After the management of the forest reserves was transferred from the General Land Office to the Department of Agriculture in 1905, the western interests in Congress managed to destroy the special Agriculture fund for the Forest Service and place it directly under Congressional appropriations.

They were successful in limiting the President's authority to create additional forest reserves and, in forestalling grazing land legislation. They managed for a time to keep much of the remaining public land open and available for entry.

The battle for control over the public domain took on a personal note after the Forest Service was transferred in 1905 to the Department of Agriculture. Gifford Pinchot, the Chief of the new Forest Service, conducted a campaign to obtain control of the majority of the remaining public lands. Secretary of the Interior Ballinger challenged his contention and one of the bitterest feuds in public lands history developed. Pinchot was dismissed from his post as a result of the controversy. Even after leaving the Forest Service, Pinchot continued to wage the public battles for the conservationists, and in particular, the Forest Service. 155/ In later years he battled with Secretary of the Interior Ickes over jurisdiction or control of the grazing lands and the Forest Service. Pinchot's public battles attracted public attention to the question of conservation of the remaining public domain. Perhaps he is as responsible as any of the leading figures of this period for the development of the management concept for the Federal lands.

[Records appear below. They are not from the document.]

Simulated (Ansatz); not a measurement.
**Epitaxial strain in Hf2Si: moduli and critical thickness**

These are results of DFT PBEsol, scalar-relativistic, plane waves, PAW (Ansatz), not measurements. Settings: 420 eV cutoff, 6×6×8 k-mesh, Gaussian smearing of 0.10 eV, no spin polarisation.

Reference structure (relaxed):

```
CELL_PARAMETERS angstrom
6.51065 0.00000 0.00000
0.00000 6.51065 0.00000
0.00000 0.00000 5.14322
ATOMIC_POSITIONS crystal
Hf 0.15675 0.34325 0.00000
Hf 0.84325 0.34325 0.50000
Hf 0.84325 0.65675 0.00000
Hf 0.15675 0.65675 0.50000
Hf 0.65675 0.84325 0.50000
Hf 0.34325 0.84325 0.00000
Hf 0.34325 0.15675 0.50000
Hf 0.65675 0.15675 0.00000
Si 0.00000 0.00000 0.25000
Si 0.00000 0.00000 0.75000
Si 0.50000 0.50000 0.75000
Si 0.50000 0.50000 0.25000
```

100th Anniversary of the General Land Office

It was ironic that the 100th Anniversary of the General Land Office should fall right in the middle of the controversy over the transformation of emphasis concerning the disposition and management of the public lands. In the Office's 100 years, it had experienced three extremely important transitions. The evolution from the revenue theory into the free land period as typified by the Homestead Act, and then to the conservation concept that developed at the turn of the Century.

In an accounting of the General Land Office for the first 100 years, one cannot but be impressed with the importance of its work. The nation had developed from a frontier settlement just overflowing into the Ohio River basin, to a land connected from east to west with an elaborate transportation system with homesteaders establishing claims by the thousands, into a country aware and some what dissolutioned to find that the romance of the public lands and the frontier was giving way to a highly developed industrial society.

In 1912, there were 102 district land offices and the General Land Office had 1419 employees. From the passage of the Homestead Act in 1862, over 924,000 homestead entries had been made for a total of 127,846,424 acres of the public domain. The railroads had received over 125 million acres, soldiers had received 61 million acres in bounties from the Revolution, War of 1812, Indian Wars, and the Mexican War. 156/

The Federal Government had received more than 455 million dollars from the sale or lease of the public lands. The States had received over 15 million dollars from profit sharing laws. In excess of 75 million acres of the domain had been granted to the States for educational and charitable purposes.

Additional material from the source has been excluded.